Painting a trailer in Boone, North Carolina
Hanging by a thread
In the summer of 2001 I was in Boone, a small town in North Carolina, in the Appalachian Mountains. Founded by Daniel Boone, he came from Pennsylvania. So did I, arriving from Pittsburgh where I had spent the previous four years. In that city I had found a lot of inspiration for my paintings, with such abounds in architecture. Not quite the case in Boone. And within its single street in town I felt a little disoriented at first.
The trailer that inspired this series of paintings was a few minutes from that street. I found it biking. And the presence of it, abandoned and deteriorated, was depressing in the eyes of the neighbors.
Initially a detail attracted me, the funny way in which a fan-shaped curtain was hooked on a broken window. This inspired my first composition, without having initially in mind to develop a whole series of paintings around it.
The only human element without appearance of damage was a sign attached to a tree that read: PRIVATE PROPERTY.

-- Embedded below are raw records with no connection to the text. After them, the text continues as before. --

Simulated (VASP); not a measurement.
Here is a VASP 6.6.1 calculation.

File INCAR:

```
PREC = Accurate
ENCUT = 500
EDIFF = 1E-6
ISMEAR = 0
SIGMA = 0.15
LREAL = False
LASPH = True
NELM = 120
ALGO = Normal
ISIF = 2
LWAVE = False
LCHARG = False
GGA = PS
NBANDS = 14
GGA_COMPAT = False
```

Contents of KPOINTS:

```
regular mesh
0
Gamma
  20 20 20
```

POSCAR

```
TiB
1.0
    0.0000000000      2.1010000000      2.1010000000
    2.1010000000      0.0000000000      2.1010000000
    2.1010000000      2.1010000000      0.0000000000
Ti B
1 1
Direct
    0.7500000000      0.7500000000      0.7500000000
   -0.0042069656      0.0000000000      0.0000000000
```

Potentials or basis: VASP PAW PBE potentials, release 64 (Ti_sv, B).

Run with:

This deterred me from trespassing and sneaking inside the caravan. In America private property is a serious matter. And over the course of several weeks I continued working on other perspectives from outside. But because during all that time nobody seemed to have any relation to these premises, finally one day I decided to enter. Although it was already visible from outside through the windows, I found its interior appearance strangely suggestive, with empty bottles of beer, wine and other spirits in the floor, a mattress lying in the middle, broken glasses… I stepped inside very carefully in order to not move any object. And through the ruin I wanted to imagine what could have happened there, what kind of family had sheltered, what circumstances would make them move and leave everything behind like that. I thought then that it was worth the risk to paint some interior views, although it was possible I could get arrested or even shot. But finally, I trespassed. I got into the caravan. Little by little I was discovering curious details and clues, like an ornament hung with an inscription: THE ORNAMENTS OF THIS HOUSE ARE FRIENDS WHO VISIT IT. It was ironic reading it now, under these circumstances.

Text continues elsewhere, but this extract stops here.